Using the health monitor

You set variables in the vault file to configure the DR health monitoring. The health monitoring is run by a Cron job script, /usr/bin/resDRstatus, which runs every minute. The Cron job file is resilient_dr-monitor. It is created and set up on the master appliance when you run the enable.dr action to enable the DR solution. If you disable DR, it is removed. The default DR tag in Syslog is resilient-dr.

The DR system involves database replication and file system synchronization. The health monitor checks both the postgres database replication and the SOAR Platform file system synchronization and logs a status message for each. For example:
Postgresql Replication Status: Running, Replication delay=56 bytes 
File Replication Status: Running (Synced)
For example, for file system replication:
resilient-filesync service isn't running

The status message is logged with priority info to Syslog. If there are problems, messages are logged as warn or error. For example, if database replication is not running, this is logged as a warn message.

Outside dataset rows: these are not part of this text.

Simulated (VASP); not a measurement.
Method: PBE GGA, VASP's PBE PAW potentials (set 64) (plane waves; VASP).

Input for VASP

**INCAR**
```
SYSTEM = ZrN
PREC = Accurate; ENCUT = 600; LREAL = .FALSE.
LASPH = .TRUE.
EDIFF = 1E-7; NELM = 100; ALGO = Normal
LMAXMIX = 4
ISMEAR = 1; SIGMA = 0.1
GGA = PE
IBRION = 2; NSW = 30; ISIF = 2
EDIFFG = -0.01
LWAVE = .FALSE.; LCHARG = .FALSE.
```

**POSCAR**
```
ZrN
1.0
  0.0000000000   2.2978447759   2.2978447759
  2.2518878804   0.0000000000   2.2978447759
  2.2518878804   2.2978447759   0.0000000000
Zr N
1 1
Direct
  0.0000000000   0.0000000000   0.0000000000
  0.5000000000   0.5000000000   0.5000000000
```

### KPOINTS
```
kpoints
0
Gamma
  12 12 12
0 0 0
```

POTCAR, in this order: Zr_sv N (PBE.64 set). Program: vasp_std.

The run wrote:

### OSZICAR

An error message is generated in the following circumstances:
  • If the number of postgres replication slots is not equal to one. If there are zero replication slots or if there is more than one, there are two slightly different error messages.
  • If the number of postgres replication connections is greater than one. This indicates an unwanted connection.
  • If postgres replication is running and the number of replication bytes exceeds the lag threshold in bytes for postgres.
  • If the resilient-filesync service is running AND the delay is greater than the lag threshold for resilient-fileync (set as number of seconds).
A warn message is generated in the following circumstances:
  • When the number of replication slots is greater than or equal to one and there are no replication connections, where there is no receiver receiving a stream from the master.
  • When the number of replication slots is greater than or equal to one and the retained transactions (in bytes) is greater than the replication retained threshold (in bytes).
  • When the resilient-filesync service is not running.

An info message is generated every minute, when the resDrStatus script runs. The resDrStatus script outputs the current postgres and resilient-filesync service status.

The /var/log/res-dr-status.log file contains all entries generated by the Disaster Recovery monitor.

The health monitor checks that database replication is running and generates a Syslog message if the replication delay is more than the configured threshold, which is configured in megabytes. You configure the threshold value in the vault file, as described in Step 5: Creating Ansible vault files.

The health monitor also checks the status of the resilient-filesync service and generates a Syslog message if the service is not running or if the delay is greater than the specified threshold, which you configure in the vault file, as a delay in seconds.

If the receiver system is not running, the master system saves the transactions that are running. When the size of saved transactions reach the value specified in the vault_vars_dr_monitor_postgres_retained_threshold variable in the vault file, a warn message is generated to alert you that the value has been reached.